But there is a very important distinction between languages that encourage a functional style but allow untracked side effects anywhere, and ones that actually enforce that your functions are "pure" functions (similar to mathematical functions). Object-oriented programming is very strongly wed to the use of impure computations3, so there are no practical object-oriented programming languages that are pure in this sense.
So the "pure" in "pure functional language" means something very different from the "pure" in "pure object-oriented language".4 In each case the "pure vs not pure" distinction is one that is completely uninteresting applied to the other kind of language, so there's no very strong motive to standardise the use of the term.
1 There are corner cases to pick at in all "pure object-oriented" languages that I know of, but that's not really very interesting. It's clear that the object metaphor goes much further in languages in which 1 is an instance of some class, and that class can be sub-classed, than it does in languages in which 1 is something else than an object.
2 All computation is about representation anyway. Computers don't know anything about numbers or anything else. They just have bit-patterns that we use to represent numbers, and operations on bit-patterns that happen to correspond to operations on numbers (because we designed them so that they would).
3 This isn't fundamental either. You could design a "pure" object-oriented language that was pure in this sense. I tend to write most of my OO code to be pure anyway.
4 If this seems obtuse, you might reflect that the terms "functional", "object", and "language" have vastly different meanings in other contexts also.

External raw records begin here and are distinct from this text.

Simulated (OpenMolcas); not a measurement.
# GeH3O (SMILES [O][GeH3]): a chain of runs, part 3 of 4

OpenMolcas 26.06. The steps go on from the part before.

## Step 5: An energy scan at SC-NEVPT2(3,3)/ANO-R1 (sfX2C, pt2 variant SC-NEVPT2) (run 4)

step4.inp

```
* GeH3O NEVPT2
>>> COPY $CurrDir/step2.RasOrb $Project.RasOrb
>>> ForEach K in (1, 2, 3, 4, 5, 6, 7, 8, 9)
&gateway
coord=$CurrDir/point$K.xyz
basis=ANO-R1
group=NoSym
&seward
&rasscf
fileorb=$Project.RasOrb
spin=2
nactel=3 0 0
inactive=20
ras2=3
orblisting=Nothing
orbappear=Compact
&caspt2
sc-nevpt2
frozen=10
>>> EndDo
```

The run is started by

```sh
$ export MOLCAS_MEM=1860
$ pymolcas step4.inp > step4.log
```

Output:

A very different angle on this question: all sorts of data in Haskell can be represented as functions, using a technique called Church encodings. This is a form of inversion of control: instead of passing data to functions that consume it, you hide the data inside a set of closures, and to consume it you pass in callbacks describing what to do with this data.
Any program that uses lists, for example, can be translated into a program that uses functions instead of lists:
-- | A list corresponds to a function of this type:
type ChurchList a r = (a -> r -> r) --^ how to handle a cons cell
-> r --^ how to handle the empty list
-> r --^ result of processing the list
listToCPS :: [a] -> ChurchList a r
listToCPS xs = \f z -> foldr f z xs
That function is taking a concrete list as its starting point, but that's not necessary. You can build up ChurchList functions out of just pure functions:
-- | The empty 'ChurchList'.
nil :: ChurchList a r
nil = \f z -> z
-- | Add an element at the front of a 'ChurchList'.
cons :: a -> ChurchList a r -> ChurchList a r
cons x xs = \f z -> f z (xs f z)
foldChurchList :: (a -> r -> r) -> r -> ChurchList a r -> r
foldChurchList f z xs = xs f z
mapChurchList :: (a -> b) -> ChurchList a r -> ChurchList b r
mapChurchList f = foldChurchList step nil
where step x = cons (f x)
filterChurchList :: (a -> Bool) -> ChurchList a r -> ChurchList a r
filterChurchList pred = foldChurchList step nil
where step x xs = if pred x then cons x xs else xs
That last function uses Bool, but of course we can replace Bool with functions as well:
-- | A Bool can be represented as a function that chooses between two
-- given alternatives.
type ChurchBool r = r -> r -> r
true, false :: ChurchBool r
true a _ = a
false _ b = b
filterChurchList' :: (a -> ChurchBool r) -> ChurchList a r -> ChurchList a r
filterChurchList' pred = foldChurchList step nil
where step x xs = pred x (cons x xs) xs
This sort of transformation can be done for basically any type, so in theory, you could get rid of all "value" types in Haskell, and keep only the () type, the (->) and IO type constructors, return and >>= for IO, and a suitable set of IO primitives. This would obviously be hella impractical—and it would perform worse (try writing tailChurchList :: ChurchList a r -> ChurchList a r for a taste).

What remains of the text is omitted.